Kia’s Stinger GT is a sophisticated sedan that takes many pages from the books of its Euro rivals.
It puts the product out there at a hard-to-ignore price.
What’s it cost?
The Stinger range comprises a slightly bewildering six models.
There’s a 2.0-litre turbo version called the T-GDi 200S which sells for $47,390, GT-Line Black Leather version at $56,490 and then a quartet of 3.3-litre V6 models in the T-GDi 330S ($50,390), and powerhouse GT models in the Black Nappa Leather $60,990, the Night Sky Edition at $63,700 and the Carbon Edition at $64,990.
The Black Nappa, Night Sky and Carbon names got me confused, because our test car was finished in neon orange, which still looked orange in the night sky — and I had so much fun driving it I forgot to see if it had Black Nappa trim or some Carbon touches.
Not to worry. I think it was the $60,990 jobbie.
All of the Stingers come with an 8-speed automatic transmission and the GT we had featured five drive modes, all of them sensible sounding.
There’s Comfort (soft damper settings smooth gear changes and acceleration). Eco (green lights lower emissions and more trees), Custom (adjust anything you see fit on the onboard computer display), Sport (tightens damping, holds motor in ready for action revs and squeezes your last meal to the forefront of your next intention).
The rear-wheel drive sedan really is a GT and comes with a 272kW/510Nm twin-turbo V6, Brembo brakes, decent suspension and steering — all presented in a striking and surprisingly spacious body.
It’s a full-sized four-door sedan with a vast liftback hatch, more than up to the task of swallowing loads of luggage.
What’s it go like?
On the road the Stinger has a lot of presence.
It looks mildly angry but not about to bite and we had the amusing experience of being challenged at the lights by an uncivilised Italian supercar.

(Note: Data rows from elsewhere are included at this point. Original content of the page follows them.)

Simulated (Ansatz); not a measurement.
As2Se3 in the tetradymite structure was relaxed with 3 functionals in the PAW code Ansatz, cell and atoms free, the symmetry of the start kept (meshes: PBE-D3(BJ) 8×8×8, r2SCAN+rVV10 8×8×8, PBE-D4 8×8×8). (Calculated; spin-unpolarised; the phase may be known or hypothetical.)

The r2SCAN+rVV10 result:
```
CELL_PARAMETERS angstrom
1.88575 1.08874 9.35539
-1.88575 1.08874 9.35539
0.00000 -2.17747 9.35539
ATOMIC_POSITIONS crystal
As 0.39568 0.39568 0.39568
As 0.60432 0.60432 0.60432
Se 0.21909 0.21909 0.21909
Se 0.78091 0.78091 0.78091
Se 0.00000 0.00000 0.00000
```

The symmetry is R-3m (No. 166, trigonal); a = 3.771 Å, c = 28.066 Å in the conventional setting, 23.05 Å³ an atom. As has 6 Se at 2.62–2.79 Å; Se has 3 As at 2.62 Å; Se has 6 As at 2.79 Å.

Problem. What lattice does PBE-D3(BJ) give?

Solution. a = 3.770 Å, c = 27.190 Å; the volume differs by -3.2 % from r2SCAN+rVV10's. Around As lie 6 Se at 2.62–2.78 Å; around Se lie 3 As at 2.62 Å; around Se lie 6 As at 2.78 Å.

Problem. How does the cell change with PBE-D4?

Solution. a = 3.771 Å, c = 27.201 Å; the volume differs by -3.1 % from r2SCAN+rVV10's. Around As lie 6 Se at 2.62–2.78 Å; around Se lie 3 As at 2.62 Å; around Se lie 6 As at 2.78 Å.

The half a million buck Italian wore a light blue tracksuit, swore loudly during the entire event and even spat flames at the Stinger before disappearing into a McDonald’s drive-through, probably for a McCafe espresso.
We just let the Vettel-wannabe go. No sense in attracting blue lights or having your picture taken on a public road.
Instead, we sent our Flying Fanta through the turns of our usual test roads, where it sat very nicely, its Michelin Pilots on 19-inch alloys doing a great job under lateral and acceleration loads.
The torque converter handles the power well allowing fast shifting in the eight-speed box.
More road feedback could make it even better, but it’s a Grand Tourer and at that it’s superb.
If you’re serious about performance, well, it has launch control as well, not to mention a limited slip diff.
It can zip to 100km/h in better than 5 seconds.
No wonder the WA Police now have some of these cars to replace the Commodores heading for the Dinosaur Park.
The interior fitment is up to Euro standard too with an 8.0-inch touch screen, Harman Kardon speakers and CarPlay all easily managed.
The seating is excellent and there’s ample space front and rear, while the cargo area’s 406 litres can be expanded to 1114 litres by folding the back seats down. That’s huge.
The steering wheel has nice weight and thickness but can possibly obscure part of the instrument cluster, but it’s okay: there’s also a head-up display.
All in all, the Stinger may leave it’s big power claims trailing in the wake of its smoothly delivered class.
Stepping into the car left an impression of attention to detail in every department.
A well designed and thought out Grand Tourer that stands out in a marketplace now dominated by SUVs.
Official fuel economy figures are an average 10.2L/100km, which are easily beaten in open road cruising, but spot-on in city traffic.
For the rest, it has all the bits expected of a modern car, cameras, parking sensors, heated and cooled seats, an electric tailgate as well as dozens of electronic aids to keep you awake (yes!) and safe.
Better headlights than expected too. Excellent reach and spread.